In Dickinson’s well-known poem about a train, a first-person speaker enjoys observing an iron horse that insists on having its own disruptive way, swallowing ground and water and noisily complaining when squeezed by a rocky cut. Carrying no freight or passengers, as Charles Anderson noted, her train exists to enact its own powerful and mechanical will, in the process offering a spectatorial thrill. In the end, however, as Domhnall Mitchell observes, the locomotive only “seems unstoppable”:
I like to see it lap the Miles –
And lick the Valleys up –
And stop to feed itself at Tanks –
And then – prodigious step
Around a Pile of Mountains –
And supercilious peer
In Shanties – by the sides of Roads –
And then a Quarry pare
To fit its Ribs
And crawl between
Complaining all the while
In horrid – hooting stanza –
Then chase itself down Hill –
And neigh like Boanerges –
Then – punctual as a Star
Stop – docile and omnipotent
At its own stable door –
Fr383
The poem nicely represents the huge destabilizing forces of the industrial revolution, not omitting the shanties and blasted bedrock, yet the conclusion, with its safe return home, has a naive and reassuring pastoralism. The poem evokes two opposing aspects of Dickinson’s life: her sympathy with her father’s invincible push for a rail link, and her dependence on the bucolic shelter he provided. Untamable and domestic, omnipotent and docile, she and her locomotive exemplify the same paradox.

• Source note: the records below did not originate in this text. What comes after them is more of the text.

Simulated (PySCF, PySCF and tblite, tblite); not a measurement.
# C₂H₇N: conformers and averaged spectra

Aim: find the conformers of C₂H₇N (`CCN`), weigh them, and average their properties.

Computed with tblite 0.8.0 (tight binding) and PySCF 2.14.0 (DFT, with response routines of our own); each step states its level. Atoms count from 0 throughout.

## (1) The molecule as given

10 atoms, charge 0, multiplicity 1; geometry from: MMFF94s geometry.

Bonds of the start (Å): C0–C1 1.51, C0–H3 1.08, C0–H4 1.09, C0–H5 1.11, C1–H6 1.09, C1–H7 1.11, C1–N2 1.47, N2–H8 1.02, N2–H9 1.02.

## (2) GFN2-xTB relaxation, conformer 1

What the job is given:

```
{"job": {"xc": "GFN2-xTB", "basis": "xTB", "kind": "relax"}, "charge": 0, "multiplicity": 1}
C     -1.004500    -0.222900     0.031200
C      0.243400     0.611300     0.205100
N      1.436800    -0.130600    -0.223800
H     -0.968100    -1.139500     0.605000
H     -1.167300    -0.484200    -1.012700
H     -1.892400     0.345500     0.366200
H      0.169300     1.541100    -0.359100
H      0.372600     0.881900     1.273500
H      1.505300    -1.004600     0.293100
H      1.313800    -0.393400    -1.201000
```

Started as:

We get the more prosaic truth about Amherst’s railroad from Helen Hunt Jackson’s description of a branch line in Mercy Philbrick’s Choice. As Jackson’s train heads for the village that marks the termination of the line, the conductor tells the two remaining passengers that the company originally intended “to connect with the northern roads; but they’ve come to a stand-still for want o’ funds, an’ more’n half the time I don’t carry nobody over this last ten miles. Most o’ the people from our town go the other way, on the river road. It’s shorter, an’ some cheaper.” The actual A&B must have been a lot duller than the poem suggests. The real thrill lay elsewhere, in the attempt to harness a supreme and overpowering force. That was partly what Edward and Emily were after, in such different ways.
Constancy Without Reward
Edward’s one term in the U.S. House of Representatives basically ended his political career, transforming him into a man without a party, sidelined and frustrated. His brief entrance on the national stage had two momentous consequences for Dickinson: she met the man, as we shall see in the next chapter, whom she came to think of as “my dearest earthly friend,” and her father’s political isolation gave her a way to understand and confront her own destiny.
Not being a career politician whose livelihood depended on getting elected, Edward did not have to adjust to changing views on the bitterly divisive issues associated with slavery. That he detested the peculiar institution seems clear: in his first year at college he argued it was “manifestly unjust for one human being to hold another in bondage,” and in 1840 he defended three local blacks who had abducted an eleven-year-old black orphan girl to keep her from being sold into slavery. Yet Edward also detested abolition, believing that a federal prohibition of slavery would violate state sovereignty and undo the Constitution. As he and other conservative Whigs recognized, our founding document, a product of negotiation and compromise, did in fact legitimize slavery. What he and they could not face was that this feature represented a catastrophic original flaw.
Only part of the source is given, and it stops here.